When baking a cake, it is commonplace, and from personal experience highly recommended, to measure ingredients accurately. Modern scales are cheap, and produce highly accurate digital readings, but how much of what you’ve just measured in the bowl ends up in the mixture? How much is stuck on the bowl, or the spoon?
This is one example, and there are many, of what’s known as the observer problem, and it exists everywhere where things are measured. Measurement in the real world requires interaction, and interaction changes things. This, for baking, is unlikely to cause really serious problems, but not all measurements are created equal.
KAE has spent the last 12 months looking at feedback surveys from a wide range of different product and service companies. There is scarcely a major business operating today which does not attempt to measure its impact on its customers (or employees, but more of that later). We have seen surveys from car rental agencies, airlines, telecoms providers, retailers and even abstract dance theatre performances.
As CX enthusiasts, it’s great to see the genuinely widespread adoption of this kind of data collection, but as we began to evaluate these surveys more critically, we started noticing the mistakes. A recent survey sent while one of the team was on holiday involved an overseas car rental – the email sent was in English, but the survey was in Italian. A simple, easily avoidable error that cast the company in a bad light – even though the experience was good!
This led us to think about the observer problem. Can experience surveys do more harm than good? Is the insight they’re able to generate worth the reputational risk that comes from a poorly made survey? It’s very difficult to tell of course, but thinking about these questions suggests some simple principles:
- Ask as little as possible and at the right time – why, when sending an email survey to one of your customers, are you asking for details that should live in your CRM and be auto-populated? Many experience surveys that we have seen ask consumers for details of the experience that could easily be auto-populated from CRM records. Our recent machine-learning model of the US checking account experience revealed that ‘not feeling valued’ was among the most important painpoints and needing to recount the details of your experience to the provider that sold you that experience is unlikely to help with this.
- Predict more, ask less – advanced analytical methods, such as those we at KAE use to calculate the impact of individual painpoints within customer journeys already allow us to calculate the likelihood of negative feedback or a churn event for customers. It is possible to know without asking that a customer who has been on hold for ten minutes is having a bad experience. Asking them to explain how bad that experience was, is probably not going to help. Instead, we could offer them a discount, or at the very least an apology.

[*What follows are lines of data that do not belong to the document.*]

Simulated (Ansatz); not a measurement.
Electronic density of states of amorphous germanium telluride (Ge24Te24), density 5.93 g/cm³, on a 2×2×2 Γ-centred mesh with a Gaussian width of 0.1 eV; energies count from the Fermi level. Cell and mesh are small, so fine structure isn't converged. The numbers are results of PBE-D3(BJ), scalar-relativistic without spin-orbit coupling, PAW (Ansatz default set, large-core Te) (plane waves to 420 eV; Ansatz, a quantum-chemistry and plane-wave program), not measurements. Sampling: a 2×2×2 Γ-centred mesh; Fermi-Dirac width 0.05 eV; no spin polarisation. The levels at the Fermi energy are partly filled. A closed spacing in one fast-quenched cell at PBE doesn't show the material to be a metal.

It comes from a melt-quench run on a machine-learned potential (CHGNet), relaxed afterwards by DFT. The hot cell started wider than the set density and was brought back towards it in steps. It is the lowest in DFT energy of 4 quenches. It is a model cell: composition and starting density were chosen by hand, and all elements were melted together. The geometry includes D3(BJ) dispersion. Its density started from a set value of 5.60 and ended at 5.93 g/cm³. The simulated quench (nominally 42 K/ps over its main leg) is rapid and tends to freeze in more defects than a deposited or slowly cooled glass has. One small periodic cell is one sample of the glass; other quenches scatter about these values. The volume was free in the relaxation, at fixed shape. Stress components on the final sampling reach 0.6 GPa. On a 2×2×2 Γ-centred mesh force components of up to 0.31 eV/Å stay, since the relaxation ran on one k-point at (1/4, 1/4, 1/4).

These principles lead to a simple workstream for businesses.
- Develop a single dynamic customer view with transactions and interactions from as many of the experiences you offer as possible. This view must include structured and unstructured data and should be easily queried for data modelling. Feeds from social media, and where possible online reviews should also be linked.
- Understand your painpoints and build systems that tell you when they’ve happened (long wait time on a call is a very simple example).
- Identify markers that will predict future change. Then project future conditional probability of customer outcomes based on different interventions.
Reducing the load your experience measurement places on your customers and allowing them to share only the data you need to help improve their experience is certainly a good plan for anyone looking to programmatically improve CX.
However, if we follow this advice, we may see the beginning of a new trend in experience management. The process described above makes it necessary to increase the measurement of both experience and outcome, i.e. what actually happens. Sentiment is used as a proxy for outcome – that high sentiment is better for business is commonly understood, but the sentiment score itself carries no specific dimensions or inherent value.
As the predictability of customer responses to experience grows, we may see a shift in the industry away from the measurement of sentiment to something altogether more sophisticated and powerful. While this will inevitably take some time – consider how long it took for NPS to be adopted in the first place – the recent emergence of holistic experience measurement software and platforms is perhaps the first indicator of this shift. We will be closely monitoring the market for more.